Convergence of life sciences, physical sciences, engineering, and beyond is critically needed in developing carbon removal solutions

by Prof Annalisa Bracco

CONTEXT: Prof Bracco says we need $1 trillion US invested globally in a multi-country and multi-sector effort to achieve carbon dioxide removal (CDR) technologies that draw 10 gigatonnes of carbon out of the atmosphere every year by 2050. Otherwise, we will fail the Paris Agreement. For context, Australia’s superannuates alone could do this twice over. So could the US Defense budget for 2024 at $2.08 trillion. Or consider that Australia alone generates $62 trillion of GDP per year. Spread across 194 UN nations, the CDR investment is surely not an impossible task. For more context, consider Forbes’ World’s Billionaires List 2024, where the top 10 richest individuals have a combined net worth more than $1 trillion US. They could literally save the Planet. 

From mid-March 2023, monthly averaged surface ocean temperatures have broken new warming records compared to all previous measures since 1979, when satellite monitoring started. 

Meanwhile, in 2023 carbon dioxide (CO₂) emissions reached a new high surpassing 37 billion tonnes (Gt). At these levels of energy needs, carbon neutrality cannot be achieved through green energy alone. While grid modernization and clean energy development is, and must remain, a vital step towards sustainability, carbon dioxide removal (CRD) technologies need to be deployed to keep global temperatures from increasing above 2o^C. 
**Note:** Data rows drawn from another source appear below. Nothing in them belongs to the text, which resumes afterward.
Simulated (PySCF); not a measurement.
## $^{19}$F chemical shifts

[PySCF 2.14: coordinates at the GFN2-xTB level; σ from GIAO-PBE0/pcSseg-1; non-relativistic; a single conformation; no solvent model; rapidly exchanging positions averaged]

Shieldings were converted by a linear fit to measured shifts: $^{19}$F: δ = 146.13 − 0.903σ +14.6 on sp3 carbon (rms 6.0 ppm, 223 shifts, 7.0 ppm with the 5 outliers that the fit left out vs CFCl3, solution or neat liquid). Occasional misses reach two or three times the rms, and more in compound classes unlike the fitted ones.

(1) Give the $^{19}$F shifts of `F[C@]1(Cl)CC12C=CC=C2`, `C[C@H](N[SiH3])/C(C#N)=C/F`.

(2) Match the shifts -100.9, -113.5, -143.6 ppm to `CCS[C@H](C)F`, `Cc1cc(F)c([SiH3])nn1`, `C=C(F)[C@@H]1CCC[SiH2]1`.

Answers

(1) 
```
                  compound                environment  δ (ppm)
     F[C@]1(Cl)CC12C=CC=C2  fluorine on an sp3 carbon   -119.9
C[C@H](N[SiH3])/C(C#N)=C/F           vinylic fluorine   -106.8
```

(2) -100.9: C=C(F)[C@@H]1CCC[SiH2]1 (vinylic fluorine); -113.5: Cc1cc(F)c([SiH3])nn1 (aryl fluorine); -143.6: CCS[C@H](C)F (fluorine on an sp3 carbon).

These technologies remove CO₂ leveraging either natural or engineered systems. Examples of CDR range from capturing carbon in the atmosphere through direct air capture to planting trees on deforested lands, restoring coastal ecosystems, and adding alkaline substances to fertilizers used in agriculture or seawater to accelerate the land and ocean natural carbon sink.

CDR must capture 10 Gt of CO₂ per year by 2050 for carbon neutrality to become a reality by the end of this century. To achieve this target, we need to develop a new technology sector that is roughly worth $1 trillion. This industry is being built, as we speak, with limited input from the science community.

Some of the proposed CDR technologies are speculative because their environmental or social impacts are probably unacceptable; for others there are questions about their effectiveness or cost. Another critical question is what role CDR can play from a policy, economic and climate justice point of view, and finally what may be legal.

Several CDR approaches aim to draw down atmospheric CO₂ by mimicking and accelerating natural carbon fluxes. Limited understanding of the climate-carbon feedback and large uncertainties in key terms that describe the evolution of these carbon fluxes hamper both the trust in climate prediction and the public support for large-scale efforts to mitigate climate change through CDR.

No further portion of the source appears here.